Zevachim Daf 93 - Exceptions of Kibus Begadim
Summary
- This shiur analyzes two unresolved questions about the status of the blood of a *chattat ha’of*, then develops the laws of *kibus begadim* for the blood of a *chattat behemah*, including splashes from garment to garment and onto a *beged tamei*, anchored in disputes among Tannaim and Amoraim. It presents Rabbi Akiva and Rabbi Shimon’s positions on whether *dam pasul* that had a *sha’at hakosher* requires *kibus*, explicates the Mishnah’s four cases that do not require *kibus*, and establishes that *kibus* applies only when the blood was initially received as a full *shiur hazayah* in a *kli sharet*. It further derives from “ve-taval … be-dam” and “min ha-dam sheba-inyan” that the *kohēn* must wipe residual blood from his finger between *hazayot*, because that remaining blood is *pasul*.
- The status of *dam chattat ha’of* that enters the *heikhal* while still in the *tzavar* remains unresolved. A baraita stating that if the bird moved itself inside and returned it remains valid cannot prove that deliberate entry renders the blood *pasul*, because its formulation targets the case of going out beyond the *azarah*, so the inference is dismissed and the doubt persists.
- # *Kibus Begadim*: From Garment to Garment
- # *Kibus Begadim* on a *Beged Tamei*
- Rava reframes the dispute: Everyone agrees we do not derive prior *tumah* from simultaneous *tumah*; Rabbi Elazar holds *hazayah* requires a *shiur* and partial *hazayot* combine, showing that material rendered *tamei* by the initial partial *hazayah* can still join to effect purification, while the Rabbis hold *hazayah* has no minimum *shiur* and purifies immediately. This framework informs whether blood that becomes *tamei* upon contact is treated as obligating *kibus*.

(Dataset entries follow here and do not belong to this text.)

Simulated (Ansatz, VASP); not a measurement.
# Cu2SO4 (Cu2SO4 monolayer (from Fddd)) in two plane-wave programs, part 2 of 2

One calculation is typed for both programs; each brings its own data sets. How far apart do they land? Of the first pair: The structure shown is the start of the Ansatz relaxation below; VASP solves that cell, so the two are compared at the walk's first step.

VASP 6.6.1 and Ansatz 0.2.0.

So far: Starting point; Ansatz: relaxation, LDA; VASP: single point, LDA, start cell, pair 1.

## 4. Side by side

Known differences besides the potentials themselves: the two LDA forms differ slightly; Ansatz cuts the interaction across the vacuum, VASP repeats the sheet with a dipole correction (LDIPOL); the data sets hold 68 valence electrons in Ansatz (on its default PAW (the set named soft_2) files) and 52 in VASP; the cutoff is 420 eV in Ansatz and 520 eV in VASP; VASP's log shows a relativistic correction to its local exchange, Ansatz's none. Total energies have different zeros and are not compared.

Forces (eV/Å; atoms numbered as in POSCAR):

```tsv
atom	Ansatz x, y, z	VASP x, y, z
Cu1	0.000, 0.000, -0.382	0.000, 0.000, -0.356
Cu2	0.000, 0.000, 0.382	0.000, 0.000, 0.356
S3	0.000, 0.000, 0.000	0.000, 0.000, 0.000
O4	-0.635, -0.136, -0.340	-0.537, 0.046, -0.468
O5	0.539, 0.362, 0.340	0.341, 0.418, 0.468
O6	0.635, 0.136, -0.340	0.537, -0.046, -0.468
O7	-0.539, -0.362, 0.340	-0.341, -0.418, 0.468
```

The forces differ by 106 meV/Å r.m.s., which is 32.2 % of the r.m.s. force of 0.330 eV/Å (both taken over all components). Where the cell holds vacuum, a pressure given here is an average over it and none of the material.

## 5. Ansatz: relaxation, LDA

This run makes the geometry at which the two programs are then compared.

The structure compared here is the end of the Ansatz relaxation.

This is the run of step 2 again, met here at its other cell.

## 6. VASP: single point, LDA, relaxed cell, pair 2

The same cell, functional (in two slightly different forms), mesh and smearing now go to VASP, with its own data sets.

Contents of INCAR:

- A baraita expounds “midamah”: only blood from a valid offering obligates *kibus begadim*, not blood from an invalid offering. Rabbi Akiva rules that if the offering had a *sha’at hakosher* but later became *pasul*, its blood still obligates *kibus*, whereas if it never had a *sha’at hakosher* its blood does not. Rabbi Shimon rules that in both cases—whether it had or did not have a *sha’at hakosher*—its blood does not obligate *kibus*.
- # Mishnah: Four Cases That Do Not Require *Kibus*
- Baraitot derive these rulings from “asher yazzeh”: only blood that is destined for *hazayah* obligates *kibus*, excluding blood that never became *ra’ui le-hazayah* (from the *tzavar*) and blood whose *hazayah* has already been performed (from the *keren* or the *yesod*).
- “Asher yazzeh” excludes a case where less than a *shiur hazayah* was received in one *kli sharet* and less than a *shiur* in another, and only later combined; such blood does not obligate *kibus*. Rabbi Zerika in the name of Rabbi Elazar extends the Parah Adumah rule to sacrificial blood: receiving *pachot mi-kshiur* in separate vessels and then combining is not *mekudash* for *hazayah*. Exegesis from “ve-taval … be-dam” in the *par Kohen Mashiach* teaches two laws: the finger must be dipped (“ve-taval,” not smeared “mi-safek”), and the blood must have had a full dipping *shiur* “be-dam” from the outset. “Min ha-dam sheba-inyan” excludes residual blood on the *kohēn’s* finger from use.
- Residual blood on the *kohēn’s* finger after a *hazayah* is *pasul*, and he must wipe it off before the next dipping. A baraita distinguishes: if blood hits a *beged* before any *hazayah* leaves his hand it obligates *kibus*; once a *hazayah* has left his hand, remaining blood does not. The *kohēn* wipes his hand at the end on the body of the animal, and between *hazayot* he wipes his finger on the rim of the *mizrak*, because the residual blood is invalid for further *hazayah*.